If this hair-style would though signify Ibos, this could either mean that the Ibos co-operated with the Edo/Bini, and were employed at court, or that they were enslaved. The latter however seams to be improbable because of the frequency of the motive and the proud presentation. Cultural and stylistic mixtures are not rare in Benin. Foreign influences have shaped Benin over centuries and have found expression in its culture. A very prominent example is the representation of Portuguese men, which were considered worth to be depicted and found their way into the bronzes, in the case of the Berlin exhibition as leopard hunters, in a background medallion and even as motive of many textile patterns.
That the Benin culture was also influenced by the neighbouring countries shows a frieze with an Oba (king of Benin) whose feet end as bowfin [amiidae; only to be found in North America nowadays] or catfishes [malapteruridae; native to South America and Africa]. His face and those of the two persons who support him stylistically still refer to Benin. A foreign influence is indicated by the six figures depicted on the left and right side, which are similar to monkeys and not at all typical for Benin. With their twisted legs they remind of a style emerging east of Benin - maybe Tsoede (Central Nigeria). Similar figures later emerge in the Cameroon grass plains, which suggest at least a strange style to the east of Benin.
A standing bronze sculpture with a cross in front of its chest, scars in the form of cats’ whiskers at the corners, and a hat stylistically is clearly Benin; though it also shows strange and unusual elements. Scars in the form of cats’ whiskers and the cross are not typical for Benin. Especially the scars refer to a stranger. This sculpture wears a [loincloth/grass skirt], the torso rests bare and is decorated with two chains, only, apart from the cross. In the right hand it holds a hook or a curved stick, and in the left one a kind of an axe or a hammer. The meaning of this standing male figure is mysterious and provokes numerous theories and assumptions. Such scars are typical for some tribes, e.g. for the Nupe, which live to the north of the Yoruba. But they can also be seen on old Ife terracottas what leads Franc Willett to the assumption they might be Ife people, which might have had the function of messengers between the two royal cities. This theory is supported by the tradition by a Portuguese man at the end of the 15th century. He also reports of a messenger of the king, who is said to have brought the symbols of authority (hat, chest cross, stick) from Ife to Benin in order to thus confirm the new king of Benin. Having successfully finished his mission, the messenger as a former slave is said to have received a cross himself as a sign of his newly retrieved freedom. Already 1919, Felix von Luschan tries to prove that this figure represents a king named “Panther”. In this case the representation of the whiskers was not to be understood materially, but only symbolically. He interprets the cross around the neck as a Christ order attributed by Portugal. Meanwhile, his theory is considered as outdated, and is hardly any more discussed.
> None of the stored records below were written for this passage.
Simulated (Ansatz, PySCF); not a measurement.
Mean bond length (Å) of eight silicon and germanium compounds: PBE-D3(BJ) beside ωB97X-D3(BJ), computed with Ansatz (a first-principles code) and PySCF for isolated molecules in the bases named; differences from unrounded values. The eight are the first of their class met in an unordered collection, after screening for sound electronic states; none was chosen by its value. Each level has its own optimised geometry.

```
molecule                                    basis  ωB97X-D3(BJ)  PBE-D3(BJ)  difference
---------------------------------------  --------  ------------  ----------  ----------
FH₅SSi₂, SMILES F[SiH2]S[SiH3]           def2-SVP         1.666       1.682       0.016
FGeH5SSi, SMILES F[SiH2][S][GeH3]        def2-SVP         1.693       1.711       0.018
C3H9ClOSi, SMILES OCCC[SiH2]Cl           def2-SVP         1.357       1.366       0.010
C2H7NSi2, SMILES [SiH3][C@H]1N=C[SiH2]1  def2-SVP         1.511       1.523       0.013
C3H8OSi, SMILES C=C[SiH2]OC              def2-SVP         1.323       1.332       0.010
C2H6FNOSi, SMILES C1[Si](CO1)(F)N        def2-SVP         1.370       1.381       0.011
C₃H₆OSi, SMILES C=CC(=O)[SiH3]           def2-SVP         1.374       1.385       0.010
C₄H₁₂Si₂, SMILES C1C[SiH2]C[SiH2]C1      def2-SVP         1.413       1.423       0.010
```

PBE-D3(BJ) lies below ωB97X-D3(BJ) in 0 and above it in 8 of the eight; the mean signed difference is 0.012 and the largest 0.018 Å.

Recent researchers as Paula Ben Amos suggest a completely different interpretation of this object. According to her theory it represents either a priest of Osanobua, the creator God, or a member of the secret “Ewua association”. Both groups are said to have worn crosses at court. Then, the cross would be a cosmogonic symbol and refer to the creation of the world. While this type can regularly be found in different modifications in Benin art, another subject cannot be found in literature and is therefore still more mysterious - the warrior on the snail. He is decorated with coral necklaces, which is typical for members of the royal court. About the meaning of the snail can only be speculated. Since animals usually are closely related to myths, a connection with the myth about the establishment of the dynasty written down by the Benin chronicler Egharevba (1893-1980) might be given: The God Osanobua sent his sons to live on earth. Each of them should take with him something useful for the journey. While the elder sons chose talents such as magic or wealth, the youngest one took a snail shell on recommendation of a bird. When the sons arrived on earth, they realized that the talents magic and wealth useful in heaven were useless on earth, because the whole surface of the earth was flooded and therefore uninhabitable. The bird instructed the junior to turn round the snail shell, and an endless quantity of sand poured out of it, which made him lord of an enormous piece of land. Thus the youngest son became ruler of the world. Possibly, the object represents the youngest son of Osanobua proudly sitting or riding on his useful shell, who hereafter became founder of the realm of Benin.
Without doubt, the Benin man and chronicler of Benin, Egharevba, has enormously contributed to the cultural memory of the ancient Western African kingdom of Benin by noting old myths and legends - many of them told by his grandmother.
It is problematic for many interpretations that his historical recordings often are not reflected, and reproduced as „facts “. Finally, his point of view can hardly be proved as incorrect by someone who is a stranger to the culture. An example in the exhibition illustrates the fact that also the data of a chronicler from Benin must be analyzed.
Already because of its function the by far over life size big head with wing-like head decoration is very special. While most other bronzes were made for representation purposes, this one, as also the female counterparts with coral hats, was used for religious rituals. In literature estimations of the age of these heads refer in uncritical repetition almost exclusively to Egharevbas remarks. Accordingly, the representation of rulers of Benin with wing-like head decoration would have been introduced by Oba Osemwede (1816-46), and therefore be at maximum 190 years old. In the exhibition an identical winged head is estimated 450 years old by the TL method. Additionally, stylistically similar heads without wings - which seem to originate from the same workshop – are regularly estimated more than 250 years old in literature. How is it possible? If all these objections were scientifically examined, Egharevbas statement would also have to be partly corrected.
Much about the bronzes is in the dark, little is clarified. Often, neither concrete data concerning the age nor the context are known in which the objects were created - from allocation over foundry workshops to individual persons. The acknowledgement of a large number of objects, which circulate on the market like the bronzes of the exhibition, apart from the already recognized objects, would offer unknown possibilities, e.g. for style comparisons. Even if one cannot always get facts which are at 100 percent certain, one can exclude step by step much which is illogic and thus gain new knowledge, as the examples of the sitting female or the Ibo hair-style have shown.